I just went through a similar mystery, so I might know the answer to yours...amc wrote: Interestingly, fixing this problem has revealed another mystery! Before burning the CD I saved the image as an iso, and then mounted the iso and looked inside the sfs files to make sure that my customizations were in there - and they were. So I burned the CD, so far so good.
But when I tried to test the CD on the same system on which I created it, booting from the CD DOES NOT SHOW ANY OF THE /root CUSTOMIZATIONS. The boot process "knows" that this system already has puppy on it, and asks me which lupusave.3fs to load, with 0 being the choice for "none". There are several on this machine, since it is set up with several "frugal" boot choices in grub.
Now since the CD does not have a lupusave.3fs (or 2fs for that matter) file on it, and all my customizations are on the CD in the lupu_520.sfs file, I would expect those to show up when I choose "none". However, they do not. All I see is the original desktop without any of the /root file changes such as wallpaper, desktop icons, etc. pfix=ram does not change this behavior. I was afraid to try pfix=clean or purge thinking that it might trash my "good" setups.
Now when I tried booting the CD on another machine that has never had puppy installed on it, *poof* like magic all my customizations show up, from from the first live boot. Wallpaper, icons, custom scripts in the /root directory, everything.
I'm not saying that this behavior is good/bad/a bug/or a feature, but it is somewhat surprising and I'd like to understand it. Can either of you or anyone explain to me what is going on? It seems that choosing "none" for the lupusave.3fs file somehow creates it's own "/root" that hides the /root on the CD in the lupu_520.sfs file.

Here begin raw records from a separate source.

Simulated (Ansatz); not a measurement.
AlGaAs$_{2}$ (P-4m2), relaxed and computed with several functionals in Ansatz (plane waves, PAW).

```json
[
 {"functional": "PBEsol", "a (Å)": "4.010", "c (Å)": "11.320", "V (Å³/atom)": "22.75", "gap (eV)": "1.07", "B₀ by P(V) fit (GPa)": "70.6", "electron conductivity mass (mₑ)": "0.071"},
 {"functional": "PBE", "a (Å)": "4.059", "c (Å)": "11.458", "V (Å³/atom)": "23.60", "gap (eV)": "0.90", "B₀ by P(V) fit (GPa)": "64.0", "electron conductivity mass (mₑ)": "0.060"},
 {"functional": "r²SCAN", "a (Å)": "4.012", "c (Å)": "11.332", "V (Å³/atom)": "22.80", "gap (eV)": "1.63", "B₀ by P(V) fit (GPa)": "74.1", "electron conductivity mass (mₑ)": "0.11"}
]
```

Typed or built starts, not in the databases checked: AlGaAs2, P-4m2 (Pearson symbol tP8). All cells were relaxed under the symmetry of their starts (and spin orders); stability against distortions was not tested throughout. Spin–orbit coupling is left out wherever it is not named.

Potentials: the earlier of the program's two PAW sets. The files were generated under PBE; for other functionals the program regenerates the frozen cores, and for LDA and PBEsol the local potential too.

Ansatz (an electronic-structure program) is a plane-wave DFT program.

Very surprising, at least to me.
Thanks,
-Aaron
When you first create a pupsave file, it asks you if you want it to copy lupu_520.sfs to the hard drive (or other media?). Once this is done, if puppy finds that file, it uses that one instead of copying the one from CD into RAM (even if the one on the hard drive is not the same as the one on the CD).
Search your hard drive (or other media?) for lupu_520.sfs and delete it. In my case, it was located in a directory named something like "l5201101.043".